This is a wonderful new book: innovative, in-depth, lucid in its examination of the details of both Cervantes’ and Flaubert’s lives, and important in its recognition of the need to compare what more often would be read separately as great French and Spanish literatures.

Fox Flaubert and Don Quijote

The Influence of Cervantes on Madame Bovary

By Soledad Fox

Sussex Academic Press

$35   200 pages

Soledad Fox
Soledad Fox

The great questions of how life influences art, how history influences and is interpreted in art, and how and why authors create particular novels in context of their respective eras, is a river of many tributaries, eddies, and courses. Flaubert and Don Quijote, The Influence Of Cervantes On Madame Bovary, by Soledad Fox, chair and professor of Romance Languages at Williams College.

Flaubert and Don Quijote begins with an exploration of Cervantes, his world, and what influences and what later criticisms of his work are important to understand. From there, Fox leads the reader into chapters that propose how this epic must have influenced the novel, Madame Bovary, by the great French author, Gustave Flaubert.

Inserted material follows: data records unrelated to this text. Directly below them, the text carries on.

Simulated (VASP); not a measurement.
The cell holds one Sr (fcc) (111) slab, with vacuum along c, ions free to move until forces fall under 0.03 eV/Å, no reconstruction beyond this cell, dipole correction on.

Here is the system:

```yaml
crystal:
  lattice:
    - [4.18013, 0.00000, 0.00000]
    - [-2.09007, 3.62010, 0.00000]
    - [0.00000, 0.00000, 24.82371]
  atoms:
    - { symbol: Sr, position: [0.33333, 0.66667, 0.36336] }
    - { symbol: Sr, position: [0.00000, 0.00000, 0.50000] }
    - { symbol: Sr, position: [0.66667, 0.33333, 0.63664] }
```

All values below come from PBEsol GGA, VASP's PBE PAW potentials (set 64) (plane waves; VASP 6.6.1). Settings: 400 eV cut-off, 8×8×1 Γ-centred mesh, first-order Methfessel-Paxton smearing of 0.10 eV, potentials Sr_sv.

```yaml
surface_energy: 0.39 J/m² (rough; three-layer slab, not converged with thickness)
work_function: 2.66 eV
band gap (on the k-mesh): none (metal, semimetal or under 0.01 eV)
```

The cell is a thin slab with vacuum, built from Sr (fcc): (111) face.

The focus of Flaubert and Don Quijote: The Influence of Cervantes on Madame Bovary, is the nature of epic writing, and how Flaubert had been inspired by reading Don Quijote as a child and subsequently read again in adulthood. Fox suggests that Flaubert embodied the core of Cervantes’ inventions and profundities within Emma Bovary, a character who was entirely foolhardy, ridiculously romantic, and even delusional to the point of madness. Madness and delusion and irony take on new heights in both works and appear as jewels that seem to reflect each other over the centuries. This is a wonderful new book: innovative, in-depth, lucid in its examination of the details of both Cervantes’ and Flaubert’s lives, and important in its recognition of the need to compare what more often would be read separately as great French and Spanish literatures.  

The in-depth examination of just how Cervantes influenced Flaubert in his writing is laid out first by a highly interesting account of just who Cervantes was and how and why he wrote what he did in his time and historical context. And Fox then writes how Flaubert, having read Cervantes at an early age, lived out the heroics of Cervantes’ characters.

Particularly interesting is Soledad Fox’s exploration of theme of irony in the works of both Flaubert and Cervantes. She offers a fascinating comparison between the nature of Don Quijote and Emma Bovary, characters whose tendency to fantasy and delusion represented literary innovation.

In Flaubert and Don Quijote Soledad-Fox has provided a fascinating insight into how the a writer of one era, in one cultural and literary tradition, can profoundly influence an author in another later era who flourished in different tradition and writes in another language.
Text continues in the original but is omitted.